| "arbitrary layering and deep nesting are not good engineering practices" Perhaps, but that's irrelevant; I'm describing the difference in how hierarchical and relational models are designed. "I prefer to use hash-map as the table with the primary key hash index, with key as the primary key and val(colname-colval-hashmap) as the row content." And what if you need a second index? Your indexing should be separate from your data model, otherwise you can't write performant relational algebra operations that apply in the general case. "It can also be implemented very elegantly with clojure.core. using hash-map operation is simpler, clearer, smoother and high performance." No it can't. Suppose I have a relation with keys: a, b, c, d and e. I want to index on a, b and the pair (c, d). How would I do that in Clojure? What happens if I later decide I also want to index on e? This is the sort of problem that's trivial to solve in a relational database, and extremely hard in Clojure, because Clojure doesn't have the functions or data structures to support data modelled in this way. That's not to say that Clojure can't have these tools; just that they aren't built into clojure.core, because that's not what it's designed for. "set, vector, list is generally not a good default data container, only used when needed" Yes they are. Sets are the basis of relational algebra. You're complecting the ideas of data representation with data indexing. Sets are a good representation of a relation, but a poor index. We can get the best of both worlds by combining the two: (def a
(let [r1 {:a/id 1, :a/name "a1", :b/id 1}
r2 {:a/id 2, :a/name "a2", :b/id 1}]
{:relation #{r1 r2}
:index
{:a/id {1 #{r1}, 2 #{r2}}
:a/name {"a1" #{r1}, "a2" #{r2}}
:b/id {1 #{r1 r2}}}}))
A data structure like this allows us to start writing efficient relational algebra. For example, with a natural join we can look for the smallest index two relations have in common.So we can begin to construct the infrastructure we need to perform relational algebra in Clojure, but it's not there to begin with, and therefore Clojure isn't designed around the relational model. |
Implementing an RMDB is not equivalent to relational algebraic operations. I think it should be to use simple, direct and lightweight the relational logic model to solve real-world problems. Don't over-optimize, over-generalize and over-complicate, keep it simple and direct.
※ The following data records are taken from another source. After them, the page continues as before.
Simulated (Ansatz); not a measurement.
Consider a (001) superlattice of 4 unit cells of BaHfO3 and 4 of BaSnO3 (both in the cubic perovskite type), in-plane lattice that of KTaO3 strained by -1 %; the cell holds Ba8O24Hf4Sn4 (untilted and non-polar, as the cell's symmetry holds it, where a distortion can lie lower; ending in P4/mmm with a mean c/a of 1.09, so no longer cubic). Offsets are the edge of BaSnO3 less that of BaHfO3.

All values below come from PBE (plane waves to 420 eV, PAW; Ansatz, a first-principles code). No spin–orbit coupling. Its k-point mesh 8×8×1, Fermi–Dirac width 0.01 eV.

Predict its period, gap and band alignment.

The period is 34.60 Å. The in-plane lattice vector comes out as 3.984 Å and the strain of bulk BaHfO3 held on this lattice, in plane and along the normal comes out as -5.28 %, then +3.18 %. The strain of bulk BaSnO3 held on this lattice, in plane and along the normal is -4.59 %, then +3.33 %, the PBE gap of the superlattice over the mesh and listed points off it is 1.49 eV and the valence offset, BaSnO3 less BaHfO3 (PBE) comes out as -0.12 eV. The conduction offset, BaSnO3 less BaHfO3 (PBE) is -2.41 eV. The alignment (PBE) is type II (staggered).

Just like we design a Database in RMDB to solve real-world projects, This is the normal way to use relational algebra and models. After the database design is complete, we don't need care how the index is implemented, and we don't need care the underlying storage of the data. I mean, clojure is used as RMDB , is not used as tool of construct RMDB .
Therefore, my method is to design the application-level data model. The problem you said does not exist. When I get the data from the database (or elsewhere), I simply transform the data to the target model, you can think of this model as a table or view, you don't need to transform again, so you don't need multiple indexes.